The framework that bootstraps the system-recognizing-system process is that of boundaries and interactions, actually inputs and outputs as well as boundary to boundary interplay. We recognize a system by virtue of its having a definable, even if very fuzzy, boundary. Without discernable boundaries there would be no nouns! There would be no objects to classify. Boundaries make it possible to isolate and focus on specifics. They also make it possible to recognize influxes and outfluxes of material, energy, and, as we will see later, messages. They make it possible to distinguish one system in contact with another. And since boundaries can actually be, subsystems in their own right, they can have 'texture', 'character', form and many other qualities that allow us to recognize both classes of systems and specific instances of a class.

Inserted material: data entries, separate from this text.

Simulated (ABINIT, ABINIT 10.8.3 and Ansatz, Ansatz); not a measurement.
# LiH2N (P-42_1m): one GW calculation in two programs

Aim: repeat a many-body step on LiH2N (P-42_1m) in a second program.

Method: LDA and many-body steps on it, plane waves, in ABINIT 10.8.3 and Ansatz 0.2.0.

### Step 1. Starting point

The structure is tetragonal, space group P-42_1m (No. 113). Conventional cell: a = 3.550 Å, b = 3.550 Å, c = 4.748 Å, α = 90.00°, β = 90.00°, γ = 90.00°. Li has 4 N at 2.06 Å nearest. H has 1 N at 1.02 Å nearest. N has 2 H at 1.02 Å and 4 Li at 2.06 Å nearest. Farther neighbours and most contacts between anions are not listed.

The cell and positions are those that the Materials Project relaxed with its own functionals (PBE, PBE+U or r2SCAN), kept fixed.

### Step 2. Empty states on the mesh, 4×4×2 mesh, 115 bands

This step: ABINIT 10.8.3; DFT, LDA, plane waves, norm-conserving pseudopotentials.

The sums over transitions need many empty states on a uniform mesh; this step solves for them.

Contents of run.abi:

Systems in the real world, even conceptual systems like philosophies, change over time, both in terms of their internal organization and their interactions with other systems — their "environment". That is, systems are dynamic; even systems that appear to us to be static in our perception of time change over a long enough time frame. Even with boundaries, all real systems are open to flows as mentioned above. Hence they can incorporate new material or energy, or reorganize as a result of information.
Relationships between systems can change, both in terms of the nature of a relationship and in terms of the real-time realization of a kind of relationship. People can start out being in love with each other and end up, some time later, hating (the opposite development would be more preferred!). Carbon atoms form very definite covalent bonds with other kinds of atoms, but those bonds can be made and broken depending on the energy fluxes around the compounds.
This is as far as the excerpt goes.